Award-winning computer scientists endorse Biden, citing Trump’s immigration policies
A group of two dozen award-winning computer scientists has endorsed Democratic presidential nominee Joe Biden in his White House bid.
In a group interview with the New York Times, the scientists said that under President Trump the U.S. could do long-term damage to the tech industry, one of the most important blocks of the country’s economy.
The group includes John Hennessy, the executive chairman of Alphabet, Google’s parent company. All the members of the group are winners of the Turing Award, which is often called the Nobel Prize of computing.
The group cited, among other things, Trump’s immigration policies that have been at times hostile to foreign students and tech professionals.
“The most brilliant people in the world want to come here and be grad students, but now they are being discouraged from coming here, and many are going elsewhere,” David Patterson, a Google distinguished engineer and former professor at the University of California, Berkeley, told the Times.

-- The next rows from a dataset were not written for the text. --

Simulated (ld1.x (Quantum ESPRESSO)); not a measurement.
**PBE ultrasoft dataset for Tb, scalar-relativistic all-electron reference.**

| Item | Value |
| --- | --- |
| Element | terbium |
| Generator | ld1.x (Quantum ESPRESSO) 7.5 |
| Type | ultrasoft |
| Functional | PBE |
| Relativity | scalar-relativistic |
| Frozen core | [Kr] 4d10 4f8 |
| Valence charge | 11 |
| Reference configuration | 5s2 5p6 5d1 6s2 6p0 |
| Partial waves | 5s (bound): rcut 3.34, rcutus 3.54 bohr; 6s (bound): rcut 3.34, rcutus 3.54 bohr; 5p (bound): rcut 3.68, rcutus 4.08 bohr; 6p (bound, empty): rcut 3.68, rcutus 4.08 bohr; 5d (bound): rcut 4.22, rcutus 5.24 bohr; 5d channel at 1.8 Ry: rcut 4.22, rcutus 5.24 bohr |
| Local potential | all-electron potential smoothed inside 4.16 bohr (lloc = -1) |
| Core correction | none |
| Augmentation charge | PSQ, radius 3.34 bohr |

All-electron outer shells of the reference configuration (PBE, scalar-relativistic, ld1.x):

Matt Sheehan, an analyst with MacroPolo, a think tank that promotes ties between the United States and China, told the Times that the U.S. wins when skilled foreign workers come to the U.S.
“There is an increasing tendency to assume that the best thing we can do is prevent China from interacting with the U.S. tech ecosystem,” Sheehan said. “But that ignores the fact the U.S. is the overwhelming winner when Chinese technologists come here, study here, work here and stay here.”
The endorsement marks the first time the group of Turing winners are throwing their support behind a political candidate. Earlier this week the Scientific American also endorsed Biden, which marked a first for them in more than 170 years.